Do you know what confuses me? I share the same reaction about the flavour. I'm a gearhead, and hence I really want to play with the rules - but the flavour... I cannot stand the new revised Wizard Implements article (Emerald Frost? Golden Wyvern?). I like the cosmology bits... and the points-of-darkness-bits... but I don't really care for the rest.

But then, I like Moorcock (esp. Elric), Earthsea, Tolkien, Howard, Lovecraft - but also Mievillé and Jordan. And guess what? I'm 20. 3E was my "Classic D&D" - I've got it 2002, started to play and love the game, dug up old 2e books, loved fluff (esp. Planescape), but hated 2E's crunch. And now, only five years later... I stand here, love the mechanics... but either don't really care for the flavour, or dislike it.

And for the record: I like anime and manga, videogames and "new-fangled stuff", and that my long-time girlfriend is into it (anime, videogames), doesn't help! ;)

And that... made me a bit wary about 4E. Later, I forgot the wariness, mainly because I'm a tinker-DM, meaning I will get 4E, look though the books, and probably throw out their flavour for my own. Or use Eberron. Or old FR. And be happy like a little child about the new mechanics unless they botcher them).

But I wonder: Who is their target group?

Cheers, LT.
 

mhensley said:
Hmm... I'm 42 and I'm really looking forward to giving 4e a try. I think 4e is more in line with my wants than 3e was as it promises to be a simpler and faster game.

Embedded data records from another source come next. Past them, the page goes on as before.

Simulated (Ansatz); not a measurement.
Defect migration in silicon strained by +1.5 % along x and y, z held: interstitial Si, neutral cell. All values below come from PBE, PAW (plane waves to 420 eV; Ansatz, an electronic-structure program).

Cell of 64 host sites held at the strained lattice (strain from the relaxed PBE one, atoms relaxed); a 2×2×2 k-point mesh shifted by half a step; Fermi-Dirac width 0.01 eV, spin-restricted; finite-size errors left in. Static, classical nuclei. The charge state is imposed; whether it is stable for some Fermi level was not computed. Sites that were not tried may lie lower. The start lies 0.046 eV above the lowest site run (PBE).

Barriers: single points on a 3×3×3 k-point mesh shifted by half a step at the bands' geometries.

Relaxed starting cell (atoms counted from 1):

Perhaps us old folks *are* the target audience (also 42 here). They release this dungeon survival guide, full of what... old adventures. They might rerelease all the old adventures with 4E, and include a boxed set of rules that includes a d20 and a crayon for good measure.
 


For the record, Dark Horse is rereleasing all of the Fafhrd & The Grey Mouser stories. The final book will be out in December. If you know someone who's never read these, the four-book set will make a nice Christmas/Hannukah present. (Note the last book is a little sexy, so be aware of them before pushing them on young fantasy fans.)

Honestly, anyone who plays D&D should give these a read, even if you donate them to the library afterwards, just to see the book that REALLY inspired much of D&D. Whereas you read LotR and have to squint to see it as a D&D game, it's shocking how close the tone and flavor of F&GM is to D&D, which it predates by years and years.
 

Wormwood said:
Targeted or not, I fear that we are the de facto audience.

We may be the defacto audience, but for many of us we certainly don't believe that we are currently targetted or even listened to by WotC.

Oh, and I agree with the OP. WotC seems clearly to be targetting 4E at the kids and hopefully trying to keep as much of the "older" gamers as they can. Probably the smart business decision.